We spoke about this in the shipper project team meeting, and the vtprotobuf implementation is so much faster that it seems obvious that we should use it. It is however not compatible with messages serialized using the default protobuf compiler: https://github.com/planetscale/vtprotobuf#mixing-protobuf-implementations-with-grpc
One way to take advantage of the vtprotobuf optimizations for Go code that can use it is to keep the existing protobuf message definitions, but also support the "wrapped JSON" message proposed in the issue description for clients that can't support an optimizied protobuf implementation. #288 (comment)

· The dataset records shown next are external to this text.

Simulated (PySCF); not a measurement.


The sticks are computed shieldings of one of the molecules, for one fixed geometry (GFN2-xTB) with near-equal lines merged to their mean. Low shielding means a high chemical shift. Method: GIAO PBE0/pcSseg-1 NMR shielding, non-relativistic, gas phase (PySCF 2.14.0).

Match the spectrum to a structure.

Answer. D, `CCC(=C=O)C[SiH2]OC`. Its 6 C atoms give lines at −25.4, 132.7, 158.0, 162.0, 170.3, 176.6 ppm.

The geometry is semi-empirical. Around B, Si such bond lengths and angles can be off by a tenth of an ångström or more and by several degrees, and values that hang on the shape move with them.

This would allow us to use the fastest implementation for the majority of the shipper clients which will be Beats or other Go processes but gives us a fallback for clients like endpoint security that wouldn't be compatible with the optimized vtprotobuf RPC. There was general support of this approach.
@leehinman one thing I'm not sure we considered is that in the real system Beats will be converting from beat.Event
-> protobuf
and then from protobuf
-> beat.Event
again on the server side.
Should we benchmark the performance of these beat.Event
conversions specifically? Or are you confident that you benchmark accurately represents the performance we'll see already?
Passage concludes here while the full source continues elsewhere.